26  In considering the implied Wald estimates of the returns to education, it is important to bear in mind that equally important impacts of school spending may extend beyond improvements in the quantity of years of completed education to the quality of education received (in both absolute and relative terms), which subsequently influence adult economic outcomes. 


the causal impacts of school spending, these effects should be present during school-age years with no corresponding effects for non-school-age years. The results of the placebo tests reveal this is indeed the case, as presented in Table 4 across the various long-run outcomes for children from poor families. For all outcomes, there are statistically significant effects of school spending during school-age years and no statistically significant effect of school spending for non-schoolage years. As further evidence of no effect for the non-school-age years, the placebo estimates are in different directions for the various outcomes showing that there was no tendency toward improving or deteriorating outcomes among unexposed cohorts in districts that saw larger or smaller increases in school spending. These falsification tests strongly support a causal interpretation of our main school spending estimates.

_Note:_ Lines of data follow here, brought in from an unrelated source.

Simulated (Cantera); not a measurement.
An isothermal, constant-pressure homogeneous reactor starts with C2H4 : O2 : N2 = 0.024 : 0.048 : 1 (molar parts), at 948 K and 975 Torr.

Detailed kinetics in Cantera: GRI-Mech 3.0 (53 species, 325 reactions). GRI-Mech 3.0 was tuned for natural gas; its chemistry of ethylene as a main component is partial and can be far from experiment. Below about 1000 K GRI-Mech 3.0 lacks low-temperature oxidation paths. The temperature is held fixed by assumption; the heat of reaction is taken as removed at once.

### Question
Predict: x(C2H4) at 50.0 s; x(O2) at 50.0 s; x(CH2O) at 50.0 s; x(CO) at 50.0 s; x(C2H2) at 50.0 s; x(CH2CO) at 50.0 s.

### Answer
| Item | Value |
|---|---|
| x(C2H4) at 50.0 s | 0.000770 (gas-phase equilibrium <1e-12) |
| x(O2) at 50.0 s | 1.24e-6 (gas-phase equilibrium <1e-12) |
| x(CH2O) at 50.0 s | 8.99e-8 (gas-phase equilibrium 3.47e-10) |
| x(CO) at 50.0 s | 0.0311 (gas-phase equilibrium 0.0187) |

Validating Using Other Data: While the tests thus far show that our estimates are internally valid, readers might wonder how these patterns might generalize to districts that are not included in the PSID. To speak to this issue, we replicated the analyses for high school graduation using the Common Core Data (CCD)—Local Education Agency Universe Survey and Non-Fiscal Survey Database—for all school districts in the US for available years 1987with the preferred research design, as reported in Appendix B. We find a similar pattern of results for the effects of reform-induced school spending changes on district-level graduation and high school dropout rates (these effects are not broken up by poverty level). Using a variant of the models (based only on state-level variation), we are also able to replicate the patterns of our main findings using the Intergrated Public Use Microdata Series from the Census for educational attainment and adult earnings (Appendix C). The similar pattern of the PSID, CCD, and Census results demonstrate that the findings are generalizable and representative for these birth cohorts, and assuage concerns that the results are specific to the PSID.

The results support a causal interpretation of the effects of per-pupil spending by uncovering sharp differences in the estimated long-run effects on cohorts born within a fairly narrow window of each other based on whether, how long, and how much SFR influenced perpupil spending during their K–12 school years. The evidence is not consistent with alternative counter-explanations or causes. Based on the robustness of the results, such an alternative cause would have to meet the following strict criteria: (a) it closely follows the timing of passage of court-mandated SFRs (given the evidence showing no pre-existing time trends); (b) its effects are constrained only to school-age years of exposure (given the evidence showing no effects for 40     non-school-age years for both pre-school ages and beyond age 17); (c) it had the largest effects on poor children in communities where SFR resulted in the largest changes in school spending;

and (d) it had no effects on individuals from non-poor-childhood families. Because we can think of no such counter-example, and because we are careful to control for a variety of potentially confounding policies and effects, we are confident that these effects can be taken as causal.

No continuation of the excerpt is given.